The writing had been on the wall for some time that Walgreens, which was added to the Dow on June 26, 2018, would be getting the heave-ho. Unlike most major stock indexes that are weighted by market cap — i.e., bigger businesses exert greater influence on the point value of an index — the Dow is a share-price-weighted index. Put simply, companies with higher share prices matter more than those with lower share prices, regardless of market cap.
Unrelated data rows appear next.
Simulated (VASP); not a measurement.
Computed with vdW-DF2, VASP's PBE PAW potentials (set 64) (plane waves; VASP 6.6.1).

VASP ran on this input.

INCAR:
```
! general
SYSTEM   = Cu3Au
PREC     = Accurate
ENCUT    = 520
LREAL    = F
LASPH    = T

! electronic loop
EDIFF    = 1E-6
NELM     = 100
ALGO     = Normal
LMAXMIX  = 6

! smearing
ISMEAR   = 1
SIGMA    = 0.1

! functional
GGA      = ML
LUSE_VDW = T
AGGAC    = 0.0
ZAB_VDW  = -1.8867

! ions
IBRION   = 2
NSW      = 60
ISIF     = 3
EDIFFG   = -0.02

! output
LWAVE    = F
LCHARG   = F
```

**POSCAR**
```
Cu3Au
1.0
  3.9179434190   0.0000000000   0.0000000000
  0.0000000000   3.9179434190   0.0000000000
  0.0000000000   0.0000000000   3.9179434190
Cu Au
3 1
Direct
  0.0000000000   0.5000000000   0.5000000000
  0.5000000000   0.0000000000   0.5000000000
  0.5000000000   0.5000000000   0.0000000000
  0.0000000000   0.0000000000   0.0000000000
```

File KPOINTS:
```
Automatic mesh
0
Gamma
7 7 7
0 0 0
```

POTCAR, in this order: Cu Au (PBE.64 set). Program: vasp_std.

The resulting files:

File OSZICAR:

As of the closing bell on Feb. 20, 23 of the Dow’s 30 components had triple-digit share prices. Walgreens Boots Alliance had the lowest share price by a considerable amount — $22.31. Based on the Dow’s divisor (the figure used to convert share price into Dow points), Walgreens accounted for just 147 points out of the index’s 38,564 points.

While I believe Walgreens represents an intriguing and inexpensive turnaround candidate that has a multipoint strategic plan already in place, the Dow’s success hinges on not only having business diversity in the index, but also having outperforming companies represent the index. Walgreens and its poor stock performance simply didn’t cut it.

After conducting a 20-for-1 stock split in June 2022, Amazon put itself on the map as a logical candidate to join the prestigious Dow Jones Industrial Average. While it’ll help replace the retail aspect that Walgreens Boots Alliance brought to the table, Amazon will also provide clues on the health of the advertising market, as well as cloud spending.

The interesting thing about Amazon is that while it generates a lot of revenue from its leading e-commerce marketplace, the margins associated with online retail sales are very low. It’s the company’s ancillary operations — which include advertising services, subscription services (e.g., Prime), and cloud infrastructure leader Amazon Web Services (AWS) — that account for the lion’s share of its operating cash flow and net income.

In particular, AWS is Amazon’s workhorse. Even though AWS accounted for less than 16% of Amazon’s net sales last year, it generated $24.6 billion in operating income, compared to just $12.2 billion for every other business segment combined!

Despite having one of the largest market caps among publicly traded companies, Amazon will slot in as only the 17th most influential component of the Dow Jones Industrial Average, based on its closing price of $167.08 on Feb. 20.

A blank paper certificate for shares of a publicly traded company.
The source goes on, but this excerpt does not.